Re: E-readers
Reply #74 –
The problem lies in the chapter markers. For some reason the "odalszámok" entry in the TOC (something about numbers?) includes a reference to every single page in the book, meaning every page has a TOC marker on the progress bar so that the entire thing is colored in.
Here's a quick fix, but note that you should be able to do the same thing with pdfmod in a GUI:
# dump the metadata to a file called info
pdftk ActaOrientalia_41.pdf dump_data output info
# delete lines 221 through 2359 and save the result in a file called info.tmp
sed -e '221,2359d' info > info.tmp
# create a new PDF with the updated PDF metadata from info.tmp
pdftk ActaOrientalia_41.pdf update_info info.tmp output ActaOrientalia_41_fixed_toc.pdf
It's possible that something should be fixed on KOReader's end as well to prevent this situation from occurring, but in this case that would mean displaying only the top-level TOC markers, thereby significantly reducing their utility.
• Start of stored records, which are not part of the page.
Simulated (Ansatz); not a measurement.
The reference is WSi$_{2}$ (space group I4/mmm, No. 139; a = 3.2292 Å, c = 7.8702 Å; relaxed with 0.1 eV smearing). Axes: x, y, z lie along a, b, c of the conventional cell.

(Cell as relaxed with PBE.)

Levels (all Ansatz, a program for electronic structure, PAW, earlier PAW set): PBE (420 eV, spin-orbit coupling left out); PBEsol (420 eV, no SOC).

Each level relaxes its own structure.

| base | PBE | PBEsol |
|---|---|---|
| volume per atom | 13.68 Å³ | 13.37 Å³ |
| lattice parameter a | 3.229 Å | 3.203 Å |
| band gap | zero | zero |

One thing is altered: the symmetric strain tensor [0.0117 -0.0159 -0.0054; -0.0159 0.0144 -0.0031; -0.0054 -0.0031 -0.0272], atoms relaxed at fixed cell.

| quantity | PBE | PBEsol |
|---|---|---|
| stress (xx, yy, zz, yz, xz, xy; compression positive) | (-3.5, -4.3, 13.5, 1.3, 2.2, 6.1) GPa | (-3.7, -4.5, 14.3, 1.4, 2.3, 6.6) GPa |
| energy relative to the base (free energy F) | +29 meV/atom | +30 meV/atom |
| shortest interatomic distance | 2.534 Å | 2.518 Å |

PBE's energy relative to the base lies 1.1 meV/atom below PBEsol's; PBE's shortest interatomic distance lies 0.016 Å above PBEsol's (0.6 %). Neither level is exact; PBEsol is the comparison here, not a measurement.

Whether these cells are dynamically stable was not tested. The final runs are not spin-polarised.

After you've done that, you could also consider:
# -j0 automatically selects the number of threads
pdf2djvu -j0 ActaOrientalia_41_fixed_toc.pdf > ActaOrientalia_41_fixed_toc.djvu
It'll take a while and it could potentially introduce a certain degree quality degradation, but the result will generally handle much better for reading. [Edit: in this case the result is somewhat disappointing, at least using the default settings — except for the fact that the resulting file is a mere 58.3 MB.)
PS Also see https://github.com/edouard-lopez/pdf2djvu-ocr which could be interesting to run some OCR to boot. Of course just running pdfsandwich and pdf2djvu manually isn't that big of a deal but the less you have to do the better.